Here is some neat parts.

However, sometimes it’s just easiest, due to politics, existing code, or other frustrating circumstances, to give each subsystem a thread. In that case, it’s best to avoid making more OS threads than cores for CPU heavy workloads (if you have a runtime with lightweight threads that just happen to balance across your cores, this isn’t as big of a deal). Also, avoid excessive communication. One nice trick is to try pipelining; each major subsystem can be working on a different game state at a time. Pipelining reduces the amount of communication necessary among your subsystems since they don’t all need access to the same data at the same time, and it also can nullify some of the damage caused by bottlenecks. For example, if your physics subsystem tends to take a long time to complete and your rendering subsystem ends up always waiting for it, your absolute frame rate could be higher if you run the physics subsystem for the next frame while the rendering subsystem is still working on the previous frame. In fact, if you have such bottlenecks and can’t remove them any other way, pipelining may be the most legitimate reason to bother with subsystem threads.

It can take a bit of mind twisting, but if you can break things up as a job queue with a set of worker threads it will scale much better in the long run. As the latest and greatest chips come out with a gazillion cores, your game’s performance will scale along with it, just fire up more worker threads.

So basically, if you’re looking to bolt on some parallelism to an existing project, I’d parallelize across subsystems. If you’re building a new engine from scratch with parallel scalability in mind, I’d look into a job queue.

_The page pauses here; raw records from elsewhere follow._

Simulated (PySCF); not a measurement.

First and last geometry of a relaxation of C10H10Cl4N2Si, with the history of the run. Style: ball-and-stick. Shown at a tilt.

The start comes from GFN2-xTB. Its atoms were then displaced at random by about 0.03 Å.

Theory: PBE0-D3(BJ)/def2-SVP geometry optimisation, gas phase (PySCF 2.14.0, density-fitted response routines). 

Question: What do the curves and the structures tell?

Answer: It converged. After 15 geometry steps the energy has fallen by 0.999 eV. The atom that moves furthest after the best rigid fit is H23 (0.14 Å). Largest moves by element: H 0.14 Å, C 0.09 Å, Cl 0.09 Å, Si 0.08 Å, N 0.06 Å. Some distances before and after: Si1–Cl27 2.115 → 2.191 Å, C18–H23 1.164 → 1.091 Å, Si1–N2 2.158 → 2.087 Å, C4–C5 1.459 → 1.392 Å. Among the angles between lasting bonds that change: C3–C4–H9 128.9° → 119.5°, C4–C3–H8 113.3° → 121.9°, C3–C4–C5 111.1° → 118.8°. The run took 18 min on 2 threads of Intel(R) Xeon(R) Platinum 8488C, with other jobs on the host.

I would suggest designing each system as a self contained module that you could thread if you wanted. This usually means having very clearly defined communication pathways between the module and the rest of the engine. I particularly like Read-Only processes like Rendering and audio as well as ‘are we there yet’ processes like reading player input for things to be threaded off. To touch on the answer given by AttackingHobo, when you are rendering 30-60fps, if your data is 1/30th-1/60th of a second out of date it really is not going to detract from the responsive feel of your game. Always remember that the main difference between application software and video games is doing everything 30-60 times a second. On that same note however, input may be one of the things you want to keep on the main thread so the rest can react to it as soon as it appears :slight_smile:

If you design your engine’s systems well enough any of them can be moved from thread to thread to load balance your engine more appropriately on a per-game basis and the like. In theory you could also use your engine in a distributed system if need be where entirely separate computer systems run each component.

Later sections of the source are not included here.